The FCA has fined Sesame Limited £6,031,200 (including a 30 per cent early settlement discount) for
failing to ensure advice given to customers was suitable and failings in the systems and controls that
governed the oversight of its appointed representatives (ARs). The penalty is made up of a £245,000 fine
for breaching Principle 9 of the Principles for Businesses and the following rules set out in the Conduct
of Business (COB) sourcebook COB 5.3.5R, COB 5.4.3R, COB 4.5.2R, COB 9.2.1R, COB 9.2.2R and COB 9.2.3R
and £5,786,299 for breaching Principle 3 of the Principles for Businesses.

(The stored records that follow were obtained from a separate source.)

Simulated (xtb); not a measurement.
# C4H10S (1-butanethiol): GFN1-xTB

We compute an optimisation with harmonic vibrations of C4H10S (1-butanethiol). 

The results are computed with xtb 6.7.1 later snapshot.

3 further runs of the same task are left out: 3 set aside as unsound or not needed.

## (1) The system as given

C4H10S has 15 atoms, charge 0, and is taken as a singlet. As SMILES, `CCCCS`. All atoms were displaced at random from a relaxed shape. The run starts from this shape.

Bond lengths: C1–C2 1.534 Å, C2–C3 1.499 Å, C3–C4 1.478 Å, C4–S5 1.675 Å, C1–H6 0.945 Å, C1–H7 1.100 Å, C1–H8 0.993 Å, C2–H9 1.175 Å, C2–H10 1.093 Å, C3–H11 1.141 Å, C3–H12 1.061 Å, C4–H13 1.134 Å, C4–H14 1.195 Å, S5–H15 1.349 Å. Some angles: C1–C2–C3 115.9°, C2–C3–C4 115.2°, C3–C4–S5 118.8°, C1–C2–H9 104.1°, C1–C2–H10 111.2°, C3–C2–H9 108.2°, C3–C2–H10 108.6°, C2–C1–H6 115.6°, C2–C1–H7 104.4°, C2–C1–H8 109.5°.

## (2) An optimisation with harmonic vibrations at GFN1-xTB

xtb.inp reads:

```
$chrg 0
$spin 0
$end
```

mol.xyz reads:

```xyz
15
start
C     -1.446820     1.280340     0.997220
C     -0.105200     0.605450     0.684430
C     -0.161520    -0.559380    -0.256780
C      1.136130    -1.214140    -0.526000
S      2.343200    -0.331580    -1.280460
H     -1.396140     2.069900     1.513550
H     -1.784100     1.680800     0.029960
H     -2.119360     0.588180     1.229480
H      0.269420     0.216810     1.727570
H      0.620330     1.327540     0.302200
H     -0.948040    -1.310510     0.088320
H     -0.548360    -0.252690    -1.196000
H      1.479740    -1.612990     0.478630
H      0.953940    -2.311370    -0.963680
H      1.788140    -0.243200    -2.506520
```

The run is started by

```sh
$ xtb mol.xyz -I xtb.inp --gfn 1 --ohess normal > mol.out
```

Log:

Between July 2005 and June 2009 Sesame advised 426 customers to invest a total of over £6.1million in
Keydata life settlement products. Sesame failed to take reasonable care to ensure the advice given by ARs
was suitable. The FCA found that Sesame failed to explain to customers all of the key risks and failed to
give a balanced view of the advantages and disadvantages of the life settlement products. In addition,
between July 2010 and September 2012, Sesame failed to take reasonable care to organise and control its
affairs responsibly and effectively and had failed to improve its oversight of the ARs. These systems and
controls failings meant that the unsuitable sales that occurred between 2005 and 2009 could have been
repeated between July 2010 and September 2012 for other investment products.